On 2/23/22 10:06, Thomas Schwinge wrote:
Hi Tom!

This is me again, following along GCC/nvptx devlopment, and asking
questions.  ;-)


Yes, thanks for that, that's useful :)

On 2022-02-19T20:07:18+0100, Tom de Vries via Gcc-patches 
<gcc-patches@gcc.gnu.org> wrote:
With the default ptx isa 6.0, we have for uniform-simt-1.c:
...
         @%r33   atom.global.cas.b32     %r26, [a], %r28, %r29;
                 shfl.sync.idx.b32       %r26, %r26, %r32, 31, 0xffffffff;
...

The atomic insn is predicated by -muniform-simt, and the subsequent insn does
a warp sync, at which point the warp is uniform again.

I understand the concern here is Independent Thread Scheduling, where the
execution of predicated-off threads of a warp ('@ ! %r33') may proceed
with the next instruction, 'shfl', without implicitly waiting for the
other threads of a warp still working on the 'atom'?  Hence, the 'sync'
aspect of 'shfl.sync', as a means that PTX provides at the ISA level such
that we're getting the desired semantics: as its first step, "wait for
all threads in membermask to arrive".


Indeed.

But with -mptx=3.1, we have instead:
...
         @%r33   atom.global.cas.b32     %r26, [a], %r28, %r29;
                 shfl.idx.b32    %r26, %r26, %r32, 31;
...

The shfl does not sync the warp, and we want the warp to go back to executing
uniformly asap.  We cannot enforce this

Is it really the case that such code may cause "permanent" warp-divergent
execution (until re-converging "somewhere")?  My understanding has been
that predicated-off threads of a warp ('@ ! %r33') would simply idle,
implicitly waiting for the other threads of a warp still working on the
'atom' -- due to the nature of a shared program counter per warp, and the
desire to re-converge as soon as possible.

For example, PTX ISA 7.2, 3.1. "A Set of SIMT Multiprocessors":

| [...]
| At every instruction issue time, the SIMT unit selects a warp that is ready 
to execute and
| issues the next instruction to the active threads of the warp. A warp 
executes one common
| instruction at a time, so full efficiency is realized when all threads of a 
warp agree on their
| execution path. If threads of a warp diverge via a data-dependent conditional 
branch, the
| warp serially executes each branch path taken, disabling threads that are not 
on that path,
| and when all paths complete, the threads converge back to the same execution 
path. [...]

So I'd have assumed that after the potentially-diverging
'@%r33'-predicated 'atom' instruction, we're implicitly re-converging for
the unpredicated 'shfl' (as long as Independent Thread Scheduling isn't
involved, which it it's for '-mptx=3.1')?
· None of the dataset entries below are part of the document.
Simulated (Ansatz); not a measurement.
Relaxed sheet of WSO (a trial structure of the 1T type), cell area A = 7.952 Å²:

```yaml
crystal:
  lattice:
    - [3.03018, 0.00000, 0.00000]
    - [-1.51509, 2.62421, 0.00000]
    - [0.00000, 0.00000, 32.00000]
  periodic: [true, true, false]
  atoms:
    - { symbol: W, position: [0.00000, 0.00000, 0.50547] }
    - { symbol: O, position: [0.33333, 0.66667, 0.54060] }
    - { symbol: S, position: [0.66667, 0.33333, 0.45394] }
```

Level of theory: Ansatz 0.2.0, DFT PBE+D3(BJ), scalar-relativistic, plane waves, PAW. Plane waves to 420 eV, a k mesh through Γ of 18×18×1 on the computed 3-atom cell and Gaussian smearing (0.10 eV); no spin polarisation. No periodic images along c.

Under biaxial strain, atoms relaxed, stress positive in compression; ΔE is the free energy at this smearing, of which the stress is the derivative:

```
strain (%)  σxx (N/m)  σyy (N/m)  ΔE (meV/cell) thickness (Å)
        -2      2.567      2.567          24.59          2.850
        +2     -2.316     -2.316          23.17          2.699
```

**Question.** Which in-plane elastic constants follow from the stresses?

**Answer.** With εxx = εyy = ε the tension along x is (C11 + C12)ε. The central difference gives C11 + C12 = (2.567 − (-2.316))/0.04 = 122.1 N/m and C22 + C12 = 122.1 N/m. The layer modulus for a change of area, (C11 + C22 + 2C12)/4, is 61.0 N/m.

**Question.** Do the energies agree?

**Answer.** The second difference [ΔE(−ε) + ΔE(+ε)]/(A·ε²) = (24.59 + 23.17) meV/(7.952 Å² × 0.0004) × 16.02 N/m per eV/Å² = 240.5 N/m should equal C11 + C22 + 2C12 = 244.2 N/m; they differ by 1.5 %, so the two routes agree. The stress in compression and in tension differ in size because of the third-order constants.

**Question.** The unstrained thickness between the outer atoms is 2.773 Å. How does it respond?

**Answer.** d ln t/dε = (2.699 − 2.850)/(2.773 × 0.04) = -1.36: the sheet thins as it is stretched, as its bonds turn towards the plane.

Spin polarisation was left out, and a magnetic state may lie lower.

As I'm understanding you, my understanding is not correct, and we may
thus be getting "permanent" warp-divergent execution as soon as there's
any predication/conditional involved that may evaluate differently for
individual threads of a warp, and we thus need such *explicit*
synchronization after all such instances?


Reading the ptx manual, I think your interpretation of what _should_ happen is right.

Regardless, the JIT is still free to translate say a block of equally predicated insns using a branch as long as it inserts a warp sync right after. And then there might be a JIT bug that optimizes that sync away, or shift it further out, past the shfl.

So perhaps the rationale should have been formulated more in terms of the shfl. Note btw that it's possible that there's a compiler bug that does a diverging branch earlier, which would give problems for the shfl, and which the check would catch.

Note that the uniform-warp-check insn doesn't enforce convergence. It only checks that the warp is convergent.

So, if the warp is not convergent, the check will abort.

If the warp is convergent, the JIT optimizer is free to optimize the check away.

And sometimes we have seen that adding the check makes the warp convergent (as in: preventing some JIT bug to trigger).

Anyway, unfortunately at this point I don't remember whether I found a smoking gun specifically for openmp.

Thanks,
- Tom

but at least check this using
nvptx_uniform_warp_check, similar to how that is done for openacc.

Likewise, detect the case that no shfl insn is emitted, and add a
nvptx_uniform_warp_check or nvptx_warpsync.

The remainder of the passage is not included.